It is your soul you need to change, not the climate. - Seneca
Every year around this time, I begin to contemplate how I am going to survive another summer of North Central Florida’s outstanding heat and humidity. I dread it with a passion. It confines me like I imagine winter cold does in other places; my days are ruled by avoidance - of being outdoors after 10am, of manual labor upstairs after 9, of vigorous exercise after 8. I feel imprisoned by the heat, and I hate it. And every year I try to tell myself that it’s a matter of attitude (and a few trips to the springs and a lot of cold showers). Thus far I’ve survived quite a few summers.

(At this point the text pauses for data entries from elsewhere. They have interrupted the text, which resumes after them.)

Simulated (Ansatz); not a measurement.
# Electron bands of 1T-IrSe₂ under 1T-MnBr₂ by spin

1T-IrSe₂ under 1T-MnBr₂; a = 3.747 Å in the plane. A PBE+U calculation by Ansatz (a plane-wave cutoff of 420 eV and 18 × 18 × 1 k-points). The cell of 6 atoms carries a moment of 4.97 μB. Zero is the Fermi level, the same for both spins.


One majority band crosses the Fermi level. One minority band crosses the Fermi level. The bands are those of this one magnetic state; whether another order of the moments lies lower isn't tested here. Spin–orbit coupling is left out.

But the quote above, read with a different emphasis, speaks to a much more serious topic: We need to change our souls so we don’t change the climate. While I’m aware of the controversy, the sources that seem least self-interested predict serious climate change during this century if we keep going as we are. It’s going to get hotter and, while this thought fills me with dread at a most basic level, it calls me to greater action than heading north for the summer, or to the springs. Why is there still argument about this? Even if we’re not absolutely sure, if there is a possibility of preventing rising ocean levels, widespread famine, and mass die-offs of species by changing our lifestyles now, why wouldn’t we? Why don’t we?
The First Gulf War of the early nineties was my first war as an adult. George Bush the Elder, in a moment of astonishing candor, called it a war in defense of our American lifestyle. This was the war where my friends were facing deployment (as opposed to this one where it’s the friends of my children), and I thought I would gladly give up my car and ride my bike every single day to save one of their lives. It’s our grandchildren who will face the catastrophe of climate change. Can’t we muster the gumption to change for them? My friend, Julie, says she has a recurring nightmare where her descendants ask her why she didn’t do something.
Jan Phillips, co-founder of Syracuse Cultural Workers says this: “No matter what our attempts to inform, it is our ability to inspire that will turn the tides.” I feel inspired by bike commuters who head out rain or shine and brave all kinds of inconvenience to avoid being “one more car,” and by folks counting food miles and travel miles, carbon footprints and the real cost of the “American Dream.” I’m inspired by those wonderful extremists who challenge themselves and others to “live simply so others can simply live.”
It’s getting hot, and I’m getting more and more
uncomfortable. I need a change of soul.